On November 14, 2014, Secretary of Energy Ernest Moniz announced that a partnership involving IBM, NVIDIA, and Mellanox was chosen to design and develop systems for Lawrence Livermore and Oak Ridge (ORNL) national laboratories. The LLNL system, Sierra, will be the next advanced technology system sited at LLNL in the Advanced Simulation and Computing (ASC) Program’s system line that has included Blue Pacific, White, Purple, BlueGene/L, and Sequoia. As the next advanced technology system, Sierra will be expected to address the most demanding computing problems that the ASC Program and its stockpile stewardship mission face. To achieve this goal, the system must provide the largest capability available to ASC applications and incorporate novel technologies that foreshadow the future directions of the Department of Energy’s (DOE’s) large-scale systems on the path to exascale computing.
The partnership’s design for Sierra uses IBM Power architecture processors connected by NVLink to NVIDIA Volta graphics processing units (GPUs). NVLink is an interconnect bus that provides higher performance than the traditional Peripheral Component Interconnect Express for attaching hardware devices in a computer, allowing coherent direct access to GPU and memory. The machine will be connected with a Mellanox InfiniBand network using a fat-tree topology—a versatile network design that can be tailored to work efficiently with the bandwidth available. Sierra is expected to be at least seven times more powerful than LLNL’s current advanced technology system, Sequoia.
Sierra is part of the CORAL procurement, a first-of-its-kind collaboration between ORNL, Argonne, and LLNL that culminated in three pre-exascale high performance computing (HPC) systems to be delivered in the 2017 timeframe. CORAL was established by DOE to leverage supercomputing investments, to streamline procurement processes, and to reduce the costs to develop supercomputers.
“Our collaborative goal was to choose two systems that, as a set, offer the best overall value to DOE. We need diversity of technologies and vendors, as well as systems that will provide value to the DOE laboratories,” says Bronis de Supinski, chief technology officer for Livermore Computing (LLNL’s supercomputing center). “Diversity helps to offset risk and ensure that future systems will continue to meet our evolving needs.”
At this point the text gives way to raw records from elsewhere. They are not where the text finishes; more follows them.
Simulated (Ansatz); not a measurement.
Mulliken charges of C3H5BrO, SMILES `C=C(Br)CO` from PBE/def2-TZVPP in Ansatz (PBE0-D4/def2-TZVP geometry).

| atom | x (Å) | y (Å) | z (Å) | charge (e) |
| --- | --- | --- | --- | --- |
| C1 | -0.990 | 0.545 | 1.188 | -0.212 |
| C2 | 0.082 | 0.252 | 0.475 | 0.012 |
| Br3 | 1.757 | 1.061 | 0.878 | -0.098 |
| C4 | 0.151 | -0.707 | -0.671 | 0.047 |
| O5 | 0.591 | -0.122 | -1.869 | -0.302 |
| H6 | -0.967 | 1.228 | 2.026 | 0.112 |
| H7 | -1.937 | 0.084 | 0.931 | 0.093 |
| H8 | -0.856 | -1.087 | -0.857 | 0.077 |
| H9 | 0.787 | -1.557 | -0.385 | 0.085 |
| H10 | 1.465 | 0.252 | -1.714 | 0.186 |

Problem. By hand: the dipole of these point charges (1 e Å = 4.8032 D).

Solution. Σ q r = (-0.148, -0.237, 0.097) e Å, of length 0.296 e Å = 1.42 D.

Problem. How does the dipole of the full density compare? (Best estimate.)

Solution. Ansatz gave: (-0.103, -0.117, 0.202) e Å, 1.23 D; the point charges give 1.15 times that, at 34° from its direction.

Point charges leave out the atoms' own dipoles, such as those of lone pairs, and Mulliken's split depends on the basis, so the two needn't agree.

The Argonne and ORNL systems will help meet the future mission needs of the Advanced Scientific Computing Research program within the DOE’s Office of Science, while Sierra will serve the mission needs of the ASC Program within the National Nuclear Security Administration. The ORNL system, called Summit, will have the same architecture as Sierra, which demonstrates the synergies between the missions of the two parts of DOE.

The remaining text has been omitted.